GAME OF THE MONTH - COUNT TO 33
There are so many games to choose from. But which ones are really worth the effort? Of course, being the Happy Scrum Master, I have quite a few favourites which I'm more than happy to share with you. After hacking our way through last month’s game, we are continuing our descent into silly laughter and madness, in order to lift our team’s spirit.
This month’s game is: COUNT TO 33
What is it?
It’s a drinking game! Or, it started out as a drinking game anyway. And now that I’m being honest, I have to admit that quite a lot of Serious Play games started out that way. Which isn’t necessarily a bad thing, now is it? Aside from the hangovers the day after and the ‘alcohol and health’ issues that I definitely do take very seriously, believe-you-me, drinking games can be incredibly fun and do bring people together even if they have trouble remembering the day after.
But…..I really believe that this game is even more fun if you play it while remaining sober. Because it’s trickier than it seems and it’s absolutely hilarious. You’ll want to be able to remember playing this game.
So what is it? It’s a counting game designed to trip people up and have them fail. Why? Because failure isn’t necessarily a bad thing. Incorporating failure into your team is important. Let’s face it: everybody fails every now and then, so the best thing you can do is make a celebration out of it. Make failure FUN and give people the confidence to fail instead of making team members who failed believe they’re doomed and it’s the end of the world. This game is a good way to create that positive atmosphere and celebrate failure together.
How does it work?
Before I explain the rules of the game, I would like to give a big shout-out to Pierre Neis, that weird but o so funny and incredible man who taught me so much, including this game. Thanks, Pierre!
And now: on with the game!
The basic rules are really simple: Start by forming a circle facing each other. In these corona times you can also do this online without the circle part, of course. The idea is to count from 1 up to 33, with each next person saying the following number out loud. But, you didn’t think it was going to be that easy, now did you? You’re not allowed to name the numbers with a 3 in them or those that can be divided by 3. When it’s your turn and one of those numbers comes up, you have to clap your hands instead.
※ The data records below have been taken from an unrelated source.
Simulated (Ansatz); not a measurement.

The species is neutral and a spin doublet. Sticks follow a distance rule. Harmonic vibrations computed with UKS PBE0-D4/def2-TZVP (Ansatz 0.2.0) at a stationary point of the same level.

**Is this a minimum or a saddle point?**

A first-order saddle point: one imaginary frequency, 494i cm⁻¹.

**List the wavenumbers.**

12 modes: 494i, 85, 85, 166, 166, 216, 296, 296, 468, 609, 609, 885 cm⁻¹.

So, Person 1 says ‘one’. Person 2 says ‘two’. Person 3 claps hands. Person 4 says ‘four’. Person 5 says ‘five’. Person 6 claps hands. And so on….all the way up to 33.
If a person fails to clap or name the correct number, they break the chain and will have to start over again. Every time someone fails, the others applaud them. You can add to the fun by making the one who failed do silly things, such as running a ‘lap of shame’ around the circle while the others give them a standing ovation, or…. I’m sure you can come up with some other awesome suggestions.
What makes this game so interesting?
First of all, it’s a great way of levelling people out. It doesn’t matter what your position within the company or job description is, everybody fucks up at ‘13’. So it a good way to break through any self-imposed hierarchies that might exist in the workplace.
Secondly, it is a great tool to help people realise that they, as a team, can decide for themselves what works best for them. As a Facilitator, I deliberately speed up the pace. After a couple rounds I will ask them who decides the pace. To which they usually reply: ‘well, Nancy, that’s you, of course’. But is it? What I want them to realise it that that isn’t necessarily true. I want to create a ‘Fuck the Management!’ sort of aha-moment, as a younger, more rebellious version of me used to love to shout. As a team, you can decide the pace that works best for you, that’s not necessarily a manager’s task. It really isn’t.
And finally, it’s a great tool to help people remember what teamwork is all about. Because they’ve all received the same instructions at the same time, people tend to stand in the circle, just looking at each other and expecting the others to know exactly what to do. And because of those expectations, they’re not really inclined to help each other. So after the third round, in my role as Facilitator, I remind them that it’s OK to step in and help each other. Success is a team effort.
And why is this one of my favourite games?
It’s a short game that really showcases the value of Serious Play. For teams, it’s a great warming up game. Everybody is standing up while playing this game, so it helps connect the brain to the body and makes people be here in the present. It’s a fairly safe game to get people to open up and create that positive and inclusive atmosphere that is essential when working with a team.
And, it’s a very useful game for me as a coach, because it clearly demonstrates the team dynamics of the group I’m working with. You instantly know who like or dislike each other and I can adjust my strategies accordingly and make the most of my sessions.
So, ready to play? One, two, …….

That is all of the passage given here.